Let $N$ be a nilpotent linear algebraic group over a field $k$.
If $k = \mathbb{C}$ and $N$ is connected, one can write $N = U \times T$, where $U$ is a unipotent algebraic group and $T$ is a torus. Can we do the same for any $k$ (with char = 0)?
Is there a characterization of a general $N$ (not necessarily connected) in terms of extensions of algebraic groups, for a general $k$ (with char = 0)?

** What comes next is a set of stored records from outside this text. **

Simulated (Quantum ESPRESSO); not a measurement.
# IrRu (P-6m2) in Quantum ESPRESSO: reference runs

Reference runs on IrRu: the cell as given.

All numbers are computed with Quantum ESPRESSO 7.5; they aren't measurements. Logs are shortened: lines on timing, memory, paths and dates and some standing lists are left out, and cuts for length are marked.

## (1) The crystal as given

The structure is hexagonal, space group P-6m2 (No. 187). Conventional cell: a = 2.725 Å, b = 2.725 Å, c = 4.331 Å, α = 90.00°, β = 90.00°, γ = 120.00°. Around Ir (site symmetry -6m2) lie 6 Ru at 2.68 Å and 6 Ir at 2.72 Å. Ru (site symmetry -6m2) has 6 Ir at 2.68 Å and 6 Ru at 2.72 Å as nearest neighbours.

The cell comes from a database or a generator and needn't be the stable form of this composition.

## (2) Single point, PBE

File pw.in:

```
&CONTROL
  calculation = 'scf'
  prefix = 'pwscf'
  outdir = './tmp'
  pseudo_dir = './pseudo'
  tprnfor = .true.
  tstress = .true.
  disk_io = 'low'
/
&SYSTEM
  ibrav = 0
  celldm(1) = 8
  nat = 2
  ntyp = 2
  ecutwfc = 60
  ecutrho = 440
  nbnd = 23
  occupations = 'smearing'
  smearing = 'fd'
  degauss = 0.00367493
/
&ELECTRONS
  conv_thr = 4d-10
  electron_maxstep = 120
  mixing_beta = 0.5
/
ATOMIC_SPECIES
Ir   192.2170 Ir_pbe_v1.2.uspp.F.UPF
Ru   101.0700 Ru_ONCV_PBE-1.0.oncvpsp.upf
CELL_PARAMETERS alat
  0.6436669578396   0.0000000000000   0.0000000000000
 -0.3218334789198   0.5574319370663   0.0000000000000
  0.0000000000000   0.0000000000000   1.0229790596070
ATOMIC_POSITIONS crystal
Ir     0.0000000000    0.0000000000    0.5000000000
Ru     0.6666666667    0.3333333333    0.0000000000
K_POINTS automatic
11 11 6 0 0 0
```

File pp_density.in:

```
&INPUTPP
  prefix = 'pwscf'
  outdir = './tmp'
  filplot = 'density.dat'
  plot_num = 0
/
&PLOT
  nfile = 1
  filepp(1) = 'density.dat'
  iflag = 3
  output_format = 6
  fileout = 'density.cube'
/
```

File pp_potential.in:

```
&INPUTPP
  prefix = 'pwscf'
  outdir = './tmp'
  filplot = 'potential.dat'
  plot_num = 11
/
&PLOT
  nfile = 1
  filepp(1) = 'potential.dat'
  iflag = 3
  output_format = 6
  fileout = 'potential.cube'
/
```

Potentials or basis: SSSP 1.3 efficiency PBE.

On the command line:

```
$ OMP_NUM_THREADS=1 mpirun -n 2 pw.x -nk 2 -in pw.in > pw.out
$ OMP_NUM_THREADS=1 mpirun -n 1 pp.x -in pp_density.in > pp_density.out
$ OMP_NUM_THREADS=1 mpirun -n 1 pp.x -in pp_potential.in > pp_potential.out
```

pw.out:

This holds in characteristic zero in general: any nilpotent linear algebraic $k$-group is the direct product of a (connected) unipotent group and a virtual torus (an algebraic group whose identity component is a torus).
First, let us prove it in the connected case. Let $U$ be the unipotent radical and $D$ a $k$-defined Levi factor. So $D$ is reductive and $N=U\rtimes D$. Since $N$ is solvable, $D$ is abelian. Since $N$ is nilpotent, we have $[N,D]=1$ ($*$), hence $N=D\times U$. This thus characterizes $D$ as the unique maximal torus in $N$, since for any torus in $N$, its projection in $U$ is a torus and thus is trivial.
Now assume $N$ arbitrary. By the previous case, we can write $N^\circ=D\times U$ with $D,U$ defined over $k$. On the other hand, there exists a finite algebraic subgroup $F$ such that $FN^\circ=N$. Replacing $F$ with its $k$-closure, we can suppose that it is $k$-defined. Then since $N$ is nilpotent, we have $[F,N^\circ]=1$. Hence $[FD,U]=1$ and $FDU=N$. We have to check that $FD\cap U=1$: indeed $FD\cap U$ is a unipotent subgroup on the one hand, and has a finite index subgroup contained in $D$ on the other hand, and hence $FU$ is finite; being contained in $U$ it is therefore trivial. Hence $N=FD\times U$, where $U$ is connected (and unipotent) and $FD$ is a virtual torus, defined over $k$.
Edit: I was asked by email why $[F,N^\circ]=1$. Otherwise, $F$ acts non-trivially on the Lie algebra $\mathfrak{n}$ of $N^\circ$ (indeed, the exponential intertwines the actions of $F$ on $N^\circ$ and on $\mathfrak{n}$). Using complete reducibility of actions of finite groups in characteristic zero, and by nilpotency of $\mathfrak{n}$, there exists $i$ such that $F$ acts non-trivially on $\mathfrak{n}^i/\mathfrak{n}^{i+1}$ (where $(\mathfrak{n}^i)$ is the lower central series). Modding out by $(N^\circ)^{i+1}$, one can suppose that $F$ acts non-trivially on the center $Z$ of $N^\circ$. Then $[F,Z]=[F,[F,Z]]$ is non-trivial (again, using complete reducibility). This contradicts nilpotency of $N$.